Bringing in Towns As Geography (Geodetic) -- Continued
In the first part we covered bringing in Mass Towns data as Planar geometry, but were stuck because
we need to transform the data to a degree based projection (in particular one listed in sys.spatial_reference_systems) to use the Geography data type,
but SQL Server 2008 has no mechanism to transform that data.
Now we shall demonstrate how to transform and import the data in a supported spatial reference system.
Transforming ESRI Shape from State Plane to WGS 84 long lat
As mentioned before SQL Server 2008 has no mechanism for doing spatial transformations, so what to do?
Using OGR to Transform the data
OGR/GDAL is a free Open Source GIS toolkit that is very useful for data loading and doing spatial transformations among other things.
Its probably the easiest to use of all the tools.

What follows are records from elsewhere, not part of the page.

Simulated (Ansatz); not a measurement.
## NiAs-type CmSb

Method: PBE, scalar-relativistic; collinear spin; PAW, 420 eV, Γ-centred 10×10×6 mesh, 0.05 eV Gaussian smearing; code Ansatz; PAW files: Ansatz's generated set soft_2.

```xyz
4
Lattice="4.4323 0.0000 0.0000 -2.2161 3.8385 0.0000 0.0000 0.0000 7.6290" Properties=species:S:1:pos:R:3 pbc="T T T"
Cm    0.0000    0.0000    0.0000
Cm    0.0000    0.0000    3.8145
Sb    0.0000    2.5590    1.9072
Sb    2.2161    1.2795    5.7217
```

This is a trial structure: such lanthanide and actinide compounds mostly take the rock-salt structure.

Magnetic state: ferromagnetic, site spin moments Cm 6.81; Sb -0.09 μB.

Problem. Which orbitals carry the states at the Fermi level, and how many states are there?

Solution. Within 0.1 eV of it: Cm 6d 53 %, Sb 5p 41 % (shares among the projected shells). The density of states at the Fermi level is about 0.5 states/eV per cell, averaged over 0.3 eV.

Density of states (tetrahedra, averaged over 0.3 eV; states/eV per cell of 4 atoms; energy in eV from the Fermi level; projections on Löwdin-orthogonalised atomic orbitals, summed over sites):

- Install it as described in our OGR2OGR Cheatsheet
- Launch the FWTools Shell from Start->All Programs->FW Tools 2..->FW Tools Shell
- CD into the directory you downloaded your data in my case
cd C:\data\gisdata
- Type the following. The below will take an ESRI shape file called TOWNSSURVEY_POLY.shp that is
of Massachusetts State Plane Meters (EPSG:26986) and transforms it to WGS 84 long lat (EPSG:4326)
ogr2ogr -f "ESRI Shapefile" -a_srs "EPSG:26986" -t_srs "EPSG:4326" towns_geodetic.shp TOWNSSURVEY_POLY.shp
- Now launch Shape2SQL.exe repeat our import step except choose the new towns_geodetic.shp, but choose Geography instead and SRID 4326. Your screen should look:
Doing Queries with Geography (Geodetic)
Now we have our data imported, Launch SQLSpatial.exe as we did before and run these queries
The below fails because Geography does not support Centroid
- get error STCentroid for type STGeography not found.
SELECT TOP 1 geom.STCentroid().STAsText() FROM towns_geodetic WHERE town = 'BOSTON'
So the first thing we learn from the above exercise, is that sometimes planar is still needed since while Geography can cover a larger region,
it is lacking many of the functions available in the regular Geometry. Refer to
SQL Server 2008 PostGIS MySQL Compare
for a compare of function/method differences between SQL Server 2008 Geography and Geometry
.
Distance Searches
One important feature that Geography (Geodetic) has over Geometry is ability to
do distances in meters using spherical coordinates and spanning large regions. In fact Isaac Kunen touches
on this a little in his blog Nearest Neighbors.
In fact doing distance queries and finding neighbors is probably the number one reason why most people will
want to use spatial queries. With this one feature, one can answer questions such as
- How many low income families are within x miles from this welfare office?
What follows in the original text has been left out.